Synchronous device open events can be used to perform intelligent
device access protections. Before the device driver open() method is
called, the daemon must first validate the open attempt, by running an
external programme or script. This is far more flexible than access
control lists, as access can be determined on the basis of other
system conditions instead of just the UID and GID.

Inode lookup events can be used to authenticate module autoload
requests. Instead of using kmod directly, the event is sent to
devfsd which can implement an arbitrary authentication before loading
the module itself.

Inode lookup events can also be used to construct arbitrary
namespaces, without having to resort to populating devfs with symlinks
to devices that don't exist.

Speculative Device Scanning

Consider an application (like cdparanoia) that wants to find all
CD-ROM devices on the system (SCSI, IDE and other types), whether or
not their respective modules are loaded. The application must
speculatively open certain device nodes (such as /dev/sr0 for the SCSI
CD-ROMs) in order to make sure the module is loaded. This requires
that all Linux distributions follow the standard device naming scheme
(last time I looked RedHat did things differently). Devfs solves the
naming problem.

The same application also wants to see which devices are actually
available on the system. With the existing system it needs to read the
/dev directory and speculatively open each /dev/sr* device to
determine if the device exists or not. With a large /dev this is an
inefficient operation, especially if there are many /dev/sr* nodes. A
solution like scsidev could reduce the number of /dev/sr* entries (but
of course that also requires all that inefficient directory scanning).

With devfs, the application can open the /dev/sr directory
(which triggers the module autoloading if required), and proceed to
read /dev/sr. Since only the available devices will have
entries, there are no inefficencies in directory scanning or device
openings.

-----------------------------------------------------------------------------

Who else does it?

FreeBSD has a devfs implementation. Solaris and AIX each have a
pseudo-devfs (something akin to scsidev but for all devices, with some
unspecified kernel support). BeOS, Plan9 and QNX also have it. SGI's
IRIX 6.4 and above also have a device filesystem.

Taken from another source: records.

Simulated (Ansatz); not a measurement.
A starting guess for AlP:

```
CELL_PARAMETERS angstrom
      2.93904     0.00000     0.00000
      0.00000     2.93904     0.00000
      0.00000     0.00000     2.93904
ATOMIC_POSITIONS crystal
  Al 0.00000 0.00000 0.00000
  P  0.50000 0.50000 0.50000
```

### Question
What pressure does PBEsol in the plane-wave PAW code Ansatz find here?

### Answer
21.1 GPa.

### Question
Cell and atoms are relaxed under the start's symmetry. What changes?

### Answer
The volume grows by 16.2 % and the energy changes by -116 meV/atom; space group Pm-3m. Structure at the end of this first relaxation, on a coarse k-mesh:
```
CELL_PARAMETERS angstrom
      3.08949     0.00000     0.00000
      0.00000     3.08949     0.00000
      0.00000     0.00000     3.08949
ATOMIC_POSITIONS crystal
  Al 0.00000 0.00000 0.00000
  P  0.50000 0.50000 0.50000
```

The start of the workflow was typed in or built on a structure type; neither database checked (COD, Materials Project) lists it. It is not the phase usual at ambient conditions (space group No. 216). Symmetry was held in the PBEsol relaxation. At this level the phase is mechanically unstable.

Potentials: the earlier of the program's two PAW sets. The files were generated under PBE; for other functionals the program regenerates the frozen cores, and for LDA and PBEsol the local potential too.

While we shouldn't just automatically do something because others do
it, we should not ignore the work of others either. FreeBSD has a lot
of competent people working on it, so their opinion should not be
blithely ignored.

-----------------------------------------------------------------------------


How it works

Registering device entries

For every entry (device node) in a devfs-based /dev a driver must call
devfs_register(). This adds the name of the device entry, the
file_operations structure pointer and a few other things to an
internal table. Device entries may be added and removed at any
time. When a device entry is registered, it automagically appears in
any mounted devfs'.

Inode lookup

When a lookup operation on an entry is performed and if there is no
driver information for that entry devfs will attempt to call
devfsd. If still no driver information can be found then a negative
dentry is yielded and the next stage operation will be called by the
VFS (such as create() or mknod() inode methods). If driver information
can be found, an inode is created (if one does not exist already) and
all is well.

Manually creating device nodes

The mknod() method allows you to create an ordinary named pipe in the
devfs, or you can create a character or block special inode if one
does not already exist. You may wish to create a character or block
special inode so that you can set permissions and ownership. Later, if
a device driver registers an entry with the same name, the
permissions, ownership and times are retained. This is how you can set
the protections on a device even before the driver is loaded. Once you
create an inode it appears in the directory listing.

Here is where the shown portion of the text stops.